Even as Donald Trump has receded from the national stage, the Republican Party has been morphing ever more into his likeness. House Republicans are using the exact same scam the Trump campaign used to trick his grassroots supporters into donating more money than they intended. Senate Minority Leader Mitch McConnell is threatening American corporations if they don't behave the way he wants them to—an unthinkable development just several years back but perfectly on par with Trump’s penchant for picking winners and losers in a supposedly free market economy.
More and more, everyone from state GOP officials to Republican leaders on the Hill—including those once considered so-called "establishment Republicans"—has adopted Trump's bellicose, my-way-or-the-highway grievance politics as the solution to their dwindling share of the voter population. It's a stunning development, particularly when Trump handed Washington Republicans their golden opportunity to cut ties after he incited a deadly riot at the Capitol on Jan. 6 that literally threatened their lives.
But no. Instead of trying to rebuild their party in a post-Trump era, they are clinging to his likeness like mice trapped on a piece of driftwood. It's an entirely desperate strategy, but GOP lawmakers and strategists also seem 100% committed to and clear about it.
The New York Times reports, "Recent party polling indicates that, more than any issue, Republican voters crave candidates who 'won’t back down in a fight with the Democrats,' a finding that showed up in a survey by the G.O.P. firm Echelon Insights earlier this year."
So instead of offering any actual policies that could benefit Americans and make their lives better, Republicans are pushing the politics of grievance and grievance alone. Forget tax cuts, the deficit, national security, or really anything the GOP once purported to stand for. They're just gonna burn it all down on the way to "owning the libs," consequences be damned. If federal incompetence kills hundreds of thousands of innocent Americans, so be it. If people can't put food on the table or find jobs, tough luck. If democracy withers on the vine, c'est la vie.
"Brass-knuckle political combat" supersedes all right now. The calculation isn't whether politicians can improve people's lives, it's whether they can make life miserable and even unbearable for certain kinds of people.

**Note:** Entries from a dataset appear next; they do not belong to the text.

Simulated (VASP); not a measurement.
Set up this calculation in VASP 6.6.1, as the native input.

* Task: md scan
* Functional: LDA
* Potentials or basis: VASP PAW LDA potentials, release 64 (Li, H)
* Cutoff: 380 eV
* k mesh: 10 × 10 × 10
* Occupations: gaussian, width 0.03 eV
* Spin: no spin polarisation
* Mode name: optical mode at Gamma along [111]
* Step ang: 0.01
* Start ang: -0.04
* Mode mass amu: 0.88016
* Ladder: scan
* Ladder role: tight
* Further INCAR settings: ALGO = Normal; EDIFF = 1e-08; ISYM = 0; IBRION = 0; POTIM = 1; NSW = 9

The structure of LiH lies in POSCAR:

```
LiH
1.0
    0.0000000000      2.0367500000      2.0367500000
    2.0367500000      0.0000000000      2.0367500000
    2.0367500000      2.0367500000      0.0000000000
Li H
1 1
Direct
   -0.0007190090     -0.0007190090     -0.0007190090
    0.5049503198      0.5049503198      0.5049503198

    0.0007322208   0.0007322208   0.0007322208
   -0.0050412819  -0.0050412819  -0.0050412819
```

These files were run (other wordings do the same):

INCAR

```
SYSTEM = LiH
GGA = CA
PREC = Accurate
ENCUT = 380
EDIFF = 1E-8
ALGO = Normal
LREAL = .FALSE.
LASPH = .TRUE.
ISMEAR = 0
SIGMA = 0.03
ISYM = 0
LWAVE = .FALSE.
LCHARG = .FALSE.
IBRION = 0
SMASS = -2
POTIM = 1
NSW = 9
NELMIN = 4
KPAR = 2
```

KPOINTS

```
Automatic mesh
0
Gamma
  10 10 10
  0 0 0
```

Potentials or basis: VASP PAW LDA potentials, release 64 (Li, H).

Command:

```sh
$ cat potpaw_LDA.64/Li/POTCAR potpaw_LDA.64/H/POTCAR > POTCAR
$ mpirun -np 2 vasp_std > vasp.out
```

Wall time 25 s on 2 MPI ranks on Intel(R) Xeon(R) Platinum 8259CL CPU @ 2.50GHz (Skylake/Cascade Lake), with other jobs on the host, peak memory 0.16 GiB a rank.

The unrestrained pugnaciousness, says GOP strategist and evangelical fire-breather Ralph Reed, is Republicans' new golden rule. “It has become the overarching virtue Republicans look for in their leaders," Reed told the Times. He noted that in a bygone era, Republicans might have watered down Georgia's voter suppression law once it drew media scrutiny and corporate backlash, and then moved on. “Now we just dig in," he offered.
Case in point: Some Republicans started threatening Major League Baseball with scrapping the antitrust exemption the league enjoys. Or witness McConnell saying corporate America might "invite serious consequences" if CEOs didn't shut their traps about voter suppression laws.
In Georgia, House Republicans voted to end a $35 million tax break for jet fuel for Delta Air Lines after the company belatedly issued a statement criticizing the GOP's voter suppression law. The GOP-led Senate has taken a pass on the bill, but Republican House Speaker David Ralston gleefully defended the punitive measure.
“You don’t feed a dog that bites your hand,” Ralston said.
Add that to your repertoire of winning campaign slogans.